GM1 Article 11 Annex E. Functional test based (FTB) methoology

CAA ORS9 Decision No. 46

GM.FTB

(a) The FTB methodology is used in the following situations:

(1) For the UAS Designer to conduct an FTB design appraisal, which demonstrates the UAS operational reliability.

(2) For the UAS Operator to take credit from the FTB design appraisal conducted by the UAS Designer to show compliance with the relevant OSOs. This has the benefit for the UAS Operator going through the OA process to provide automatic compliance with a number of OSOs, in particular when the Operator does not have a fully established relationship with the Designer or does not have access to the UAS design data.

(3) For the UAS Operator to demonstrate safe and successful operations over time in order to expand their operational approval, based on the concept of “reliability growth model”.

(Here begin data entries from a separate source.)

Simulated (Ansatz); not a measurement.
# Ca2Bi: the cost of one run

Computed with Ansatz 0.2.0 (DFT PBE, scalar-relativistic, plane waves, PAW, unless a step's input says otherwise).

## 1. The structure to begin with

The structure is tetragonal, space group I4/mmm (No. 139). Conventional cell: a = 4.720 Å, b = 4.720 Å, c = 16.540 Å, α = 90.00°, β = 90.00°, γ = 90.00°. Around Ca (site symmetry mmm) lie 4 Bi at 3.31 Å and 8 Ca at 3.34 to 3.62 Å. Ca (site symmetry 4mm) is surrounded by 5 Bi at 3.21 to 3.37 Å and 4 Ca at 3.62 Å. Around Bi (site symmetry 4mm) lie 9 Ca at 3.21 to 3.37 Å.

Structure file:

(4) The FTB methodology is not considered feasible for UAS operations with a SAIL above V.

These three approaches are detailed in the following sections.

(b) The UAS Designer may use the FTB methodology to conduct an FTB design appraisal, which demonstrates the UAS operational reliability. The following aspects should be considered in applying the FTB methodology:

(1) Functional testing should be conducted, which may be divided into two types:

(i) ‘Functional tests’ are operational test cycles that are fully representative of end-state operations, with test points that verify safe operation at the operational limits and corners of the UA envelope.

(ii) ‘Induced failure tests’, which typically address demand-based systems, i.e. systems that are not continuously active and are triggered only under certain failure conditions. These tests are required where functional tests alone are not sufficient to demonstrate operational reliability, e.g. to cover likely failures.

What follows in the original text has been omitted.